The Minecraft phenomenon looks like it’s here to stay – and isn’t that great? The game just keeps giving, with the recent updates to the mobile platform revealing even more adventure, creativity and opportunity – children and adults alike get enthused with the creative aspect of Minecraft – something educators are starting to tap into to support learning within schools.
So what’s it all about?
Comparisons are regularly made to LEGO, and it’s easy to understand such an appraisal both are open-ended, offer creative creations, and share the essential ‘blockiness’. The main, huge and significant difference in comparing the two is the lack of any instructions from the Minecraft creator. Buy some LEGO, and you are given guidance on how to create your model, but with Minecraft the virtual world is yours to discover – with hidden nuggets, tips and knowledge all secreted within the platform.
In fact, for those who want guidance or inspiration, there are a plethora of books, wikis, galleries, YouTube videos or online threads which can encourage – but what’s the point? There are PC/Mac, game console version of the game, or (Minecraft Pocket) apps which support portability for Android and iPad/iPhone. Two modes are available (Pocket edition), with our main focus for this article based on the ‘Creative Game Mode’ for tablets*.

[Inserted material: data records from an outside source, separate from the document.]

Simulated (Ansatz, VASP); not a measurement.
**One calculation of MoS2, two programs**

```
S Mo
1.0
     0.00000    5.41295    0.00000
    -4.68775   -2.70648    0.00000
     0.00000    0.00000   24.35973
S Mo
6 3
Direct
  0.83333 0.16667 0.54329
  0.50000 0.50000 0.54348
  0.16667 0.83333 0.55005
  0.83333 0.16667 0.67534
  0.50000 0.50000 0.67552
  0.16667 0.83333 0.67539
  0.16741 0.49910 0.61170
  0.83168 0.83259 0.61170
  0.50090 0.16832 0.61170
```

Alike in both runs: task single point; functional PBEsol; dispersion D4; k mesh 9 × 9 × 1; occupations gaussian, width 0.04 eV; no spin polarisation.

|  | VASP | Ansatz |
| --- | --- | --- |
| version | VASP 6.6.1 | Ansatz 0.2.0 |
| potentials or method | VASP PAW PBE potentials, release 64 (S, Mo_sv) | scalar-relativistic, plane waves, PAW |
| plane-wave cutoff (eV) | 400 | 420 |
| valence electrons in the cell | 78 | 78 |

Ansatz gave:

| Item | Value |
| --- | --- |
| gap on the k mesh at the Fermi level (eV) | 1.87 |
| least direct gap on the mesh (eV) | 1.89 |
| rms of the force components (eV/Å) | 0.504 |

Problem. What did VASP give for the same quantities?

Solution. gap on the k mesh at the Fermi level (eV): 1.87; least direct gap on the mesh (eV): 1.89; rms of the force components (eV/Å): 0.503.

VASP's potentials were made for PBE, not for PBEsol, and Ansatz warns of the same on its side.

Within the game you can build, destroy or grow using the tools and blocks as you command the main character, Steve using blocks programmed within the game.
That’s all very well, but why is it relevant to education?
- Encourages Creative Thinking
- Encourages Problem Solving
- Encourages Dialogue
- Encourages Story-Telling
- Encourages Logical Thinking
- Encourages Learning through Play
- Encourages Planning
- Encourages Individuality
- Encourages Concentration
- Encourages Engagement
- Encourages Design Thinking
- Encourages Cross Curriculum Opportunities
Minecraft is also very popular with children, so the kudos gained by using the game as an impetus for learning should not be overstated. Thinking creatively, there are opportunities to add Minecraft into many subject areas: mathematics (for example: size, symmetry, adding, multiplication); literacy (for example: creative story writing, instruction writing); Design & Technology (need we say more?). In fact, with the development of 3D printing, it is possible for designs to be actually ‘printed’ out, so pupils have something to show for their design work (see our article at bit.ly/uked14aug10) using PrintCraft technology.
Some schools have embraced the idea of using Minecraft as a cross-curriculum stimulus for creative topics. Staff at a primary school in Northamptonshire showcased the work of their pupils when the whole school embraced on a Minecraft inspired project called ‘Bridgecraft’. The cross curriculum element was explained by teacher Stacey Ramm: “I’d been doing some training with the University of Northampton in an area called STEAM, which stands for Science, Technology, Engineering, Arts and Maths – so we felt we’d be looking at those subjects with something that the children had been trying to teach me about – Minecraft. So we wanted to see how we could incorporate something that the children were already engaged with and hijack it for learning in school.” See UKEdChat article at bit.ly/uked14aug11.
Isn’t Minecraft Just a Craze?
Well, if it is, it has been going for quite a while now. With the updates and further developments promised, there is little chance of the game stagnating. Maintained in Sweden by founder Markus Persson the game was released in 2011 and estimated to have sold tens of millions of copies since. It is possible to get fully immersed in the game, with some dedicated Star Wars fans recently creating part of ‘A New Hope’ from within the Minecraft platform (see bit.ly/uked14aug12) – the options are endless.
Minecraft Pocket is available for:
iPad/iPhone at bit.ly/uked14aug13
Android at bit.ly/uked14aug14
Initially, we were sceptical about the potential that Minecraft has to offer for education, but once you get to play around with it, start creating, and look at how engaged children become with it, you can soon get captivated, working out the possibilities of your own creativity.
*The full version of Minecraft, on PC and Game Consoles can allow for online collaboration with remote players, therefore teachers have an opportunity to talk about the Internet Safety issues that this raises. Collaborative play is allowed on the Pocket Edition (Tablets), but only with users on the same Wi-Fi network.